To maintain a satisfactory level of gain from 30 MHz, it is then necessary to employ families of antennas occupying at most the allotted volume.
Additionally, producing an antenna array comprising multiple radiating elements in this same volume is even more difficult and clearly represents one of the main problems that designers have to solve.
What is more, the assembly of ultra wideband antennas leads to coupling phenomena between the antennas and with the supporting structure.
They lead to resonances which are often incompatible with a target application and with the required frequency domain, the latter being more than a decade.
Added to these difficulties is the integration of the sensor within a complex operational environment, such as the roof of a vehicle, which leads to coupling effects negatively affecting the radiation patterns of the antennas, their gain, and also their polarisation state.
This latter observation leads to envisaging sensors capable of handling polarisation diversity in order to increase the reliability of their detections.

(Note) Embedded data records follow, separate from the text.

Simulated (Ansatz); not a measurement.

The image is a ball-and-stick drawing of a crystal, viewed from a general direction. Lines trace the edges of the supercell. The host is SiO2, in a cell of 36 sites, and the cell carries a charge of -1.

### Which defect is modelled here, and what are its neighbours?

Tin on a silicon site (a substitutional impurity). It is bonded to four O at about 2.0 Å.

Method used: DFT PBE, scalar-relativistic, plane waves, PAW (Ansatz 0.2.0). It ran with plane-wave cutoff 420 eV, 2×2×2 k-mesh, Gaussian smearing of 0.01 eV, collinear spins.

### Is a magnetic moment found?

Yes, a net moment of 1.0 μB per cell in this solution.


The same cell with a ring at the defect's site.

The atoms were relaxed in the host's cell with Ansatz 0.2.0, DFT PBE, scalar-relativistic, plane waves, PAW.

A logical way in which to handle this polarisation diversity naturally consists of diversifying the polarisation state of the antennas forming the array.
For example, certain radiating elements may exhibit a linear vertical polarisation, while others have horizontal polarisation.
Another difficulty encountered is the mechanical production of such systems, which leads to constraints in terms of cost and resistance to harsh environments.
Various antennas and antenna arrays are described in the prior art, some examples of which will be given below.
For frequencies of a few tens of to a few hundred MHz, compact radiogoniometry arrays do not offer sufficient phase diversity whenever the radiating elements used without beamforming are omnidirectional.
Thus, the solutions brought to market by the company Rohde and Schwarz with the reference ADD197® and by the company TCI for the device 647D® are capable of reception with vertical polarisation and with horizontal polarisation but have a bulky diameter of over one metre.
The solution by the company TCI is composed of radiating elements which resemble sectorial antennas of Vivaldi type (a term known to those skilled in the art), but their dimensions make setting up directional radiation in the VHF band unlikely.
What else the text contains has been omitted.